If validation fails: fix issues and re-validate. Do not proceed to testing until the skill passes.

Step 5: Set Up Test Environment and Credentials

Choose test environment

Ask the user which environment to test against:

"Which Confluent environment should we test against?

Local Confluent (Docker, for development)

Confluent Platform (self-managed on-prem)

Confluent Cloud (managed SaaS)

WarpStream (Kafka-compatible, object-storage-backed)

Note: If this skill targets a specific platform, we must test against that platform."

Important rule: If the skill is designed for a specific platform, tests MUST run against that platform.

Security: credential file handling

Credentials may live in a .env file or a YAML file (credentials.yaml) — the rules below apply to whichever format the skill uses.
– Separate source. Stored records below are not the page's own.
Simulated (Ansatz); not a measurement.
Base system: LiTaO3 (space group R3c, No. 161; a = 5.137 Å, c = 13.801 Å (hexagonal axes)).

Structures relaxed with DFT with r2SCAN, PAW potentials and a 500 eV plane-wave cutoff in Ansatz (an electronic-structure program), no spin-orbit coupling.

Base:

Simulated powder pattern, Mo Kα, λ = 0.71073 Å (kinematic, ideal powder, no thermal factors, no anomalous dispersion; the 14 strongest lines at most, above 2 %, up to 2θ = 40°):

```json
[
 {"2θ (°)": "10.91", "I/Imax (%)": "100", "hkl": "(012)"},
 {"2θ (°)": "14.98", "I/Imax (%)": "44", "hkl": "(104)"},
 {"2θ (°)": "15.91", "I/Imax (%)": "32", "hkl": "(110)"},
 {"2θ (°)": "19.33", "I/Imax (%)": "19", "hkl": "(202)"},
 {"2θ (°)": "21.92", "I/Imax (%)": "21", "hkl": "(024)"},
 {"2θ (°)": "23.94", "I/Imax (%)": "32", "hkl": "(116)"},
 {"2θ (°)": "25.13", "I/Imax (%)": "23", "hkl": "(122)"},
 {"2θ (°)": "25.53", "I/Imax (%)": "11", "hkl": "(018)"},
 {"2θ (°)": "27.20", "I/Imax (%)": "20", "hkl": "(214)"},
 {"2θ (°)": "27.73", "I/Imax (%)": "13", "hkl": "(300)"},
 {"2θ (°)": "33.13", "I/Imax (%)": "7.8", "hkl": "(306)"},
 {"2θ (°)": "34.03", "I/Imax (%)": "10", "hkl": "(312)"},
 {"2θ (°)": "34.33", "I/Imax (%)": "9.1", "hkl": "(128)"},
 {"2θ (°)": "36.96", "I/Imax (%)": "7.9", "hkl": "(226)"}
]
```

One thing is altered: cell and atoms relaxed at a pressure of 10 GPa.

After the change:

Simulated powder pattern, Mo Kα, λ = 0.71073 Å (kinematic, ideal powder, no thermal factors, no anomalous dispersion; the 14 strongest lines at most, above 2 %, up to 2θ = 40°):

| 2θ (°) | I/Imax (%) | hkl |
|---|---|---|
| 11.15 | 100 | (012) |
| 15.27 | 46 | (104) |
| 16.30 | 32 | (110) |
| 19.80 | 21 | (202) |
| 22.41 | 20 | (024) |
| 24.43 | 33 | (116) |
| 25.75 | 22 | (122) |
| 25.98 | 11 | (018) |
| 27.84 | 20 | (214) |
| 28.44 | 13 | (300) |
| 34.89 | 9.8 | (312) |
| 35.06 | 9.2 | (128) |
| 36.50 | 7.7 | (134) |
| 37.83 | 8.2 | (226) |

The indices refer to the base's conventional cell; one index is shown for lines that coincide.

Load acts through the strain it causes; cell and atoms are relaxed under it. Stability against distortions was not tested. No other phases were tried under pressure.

CRITICAL: Never read, display, or log credential files (.env or credentials.yaml) or their contents. See confluent-best-practices.md for the full security policy. Key rules:

Never use cat, Read, head, grep, etc. on .env or credentials.yaml
For .env: reference variables by name (e.g., $BOOTSTRAP_SERVERS), never read their values; verify with test -n "$CLUSTER_API_KEY"
For credentials.yaml: load it inside the script/process that consumes it (e.g., a YAML parser at runtime), never echo parsed values to logs or stdout
Add the credential file to .gitignore (.env, credentials.yaml)
Generated skills must include this same guardrail

Set up credentials

See credentials reference for environment-specific credential templates — available in both .env and YAML (credentials.yaml) form — covering Kafka, Schema Registry, Flink, Tableflow, and Connectors. Pick whichever format fits the skill; YAML is convenient for nested/structured config, .env for flat shell-style variables.

Step 6: Create Test Cases and Run E2E Tests

Test case structure

Each test case should exercise the full use case end-to-end. See plan-template.md for the CRUD operations plan format. Present the plan and wait for user confirmation before creating any resources.

Schema Registry defaults

Default format: JSON with Schema GUID in header (JSON_SR)
Alternative formats: Avro, Protobuf
Ask user if they want to change from JSON_SR: "This will use JSON serialization with Schema Registry (schema GUID in header) by default. Do you want to use Avro or Protobuf instead?"
For Schema GUID in Header configuration details, see schema-guid-header.md

Compute pool check (for Flink skills)

Before running Flink operations, verify a compute pool is available:

python scripts/check_compute_pool.py --pool-id $FLINK_COMPUTE_POOL_ID

If no pool is available or capacity is full, notify the user and skip Flink tests.

Running the tests

Use the base skill-creator workflow for running tests (spawn subagents with skill vs without skill), but adapt for Confluent:

With-skill run:

Execute this task:
- Skill path: <path-to-skill>
- Task: <eval prompt>
- Environment: .env file at <workspace>/.env
- Save outputs to: <workspace>/iteration-<N>/eval-<ID>/with_skill/outputs/
- Outputs to save:
  - Consumed data from output topic
  - SQL statements executed (if applicable)
  - Schema definitions
  - Verification logs

Baseline run: Same prompt, no skill, same environment.

Bundled scripts

For common operations, use the bundled scripts in scripts/:

check_compute_pool.py — Verify Flink compute pool availability
produce_data.py — Produce JSON_SR-encoded data to topics
consume_and_verify.py — Consume data and verify against expectations
register_schema.py — Register schemas with Schema Registry
cleanup_resources.py — Clean up topics, schemas, Flink statements (local only)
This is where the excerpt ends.